Rail firm has missed targets for
NORTHERN Rail has continually failed to hit punctuality targets for two years – proving the chaos did not begin with May’s timetable changes.
The operator has not run the expected number of trains on time in any month since June 2016, just weeks after it took up the contract.
It has also missed its cancellation targets every month since last August, bar January.
By June 1 of this year it was cancelling up to 340 trains a day.
Meanwhile, it has also failed to deliver five key commitments laid out in its franchise agreement – including new Sunday services, new trains and more trains an hour.
When the Northern franchise was announced to fanfare in 2015, the government said it amounted to a ‘massive boost to rail services.’
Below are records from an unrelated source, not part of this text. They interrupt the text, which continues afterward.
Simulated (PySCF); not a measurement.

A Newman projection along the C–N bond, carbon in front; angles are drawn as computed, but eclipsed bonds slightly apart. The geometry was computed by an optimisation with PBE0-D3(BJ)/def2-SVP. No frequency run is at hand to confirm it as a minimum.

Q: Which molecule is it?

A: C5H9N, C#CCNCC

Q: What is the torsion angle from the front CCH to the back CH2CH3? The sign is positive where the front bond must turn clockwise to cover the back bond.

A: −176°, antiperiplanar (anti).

But an update to council chiefs shows it was already missing its punctuality targets by the time it saw a ‘significant decline in performance in autumn last year’ – and long before the timetabling fiasco of May 20.
‘Short-forming,’ which is when fewer carriages are used than planned, also began to rocket in December, particularly on lines around north Manchester.
By March, four times more trains were being cancelled in Lancashire and Cumbria – 649 – than two years earlier, the month before Northern took over.
Overall the worstaffected line since the franchise began has been the Blackpool to Manchester Victoria route, where up to a third of trains have been delayed in any given month over the past two years.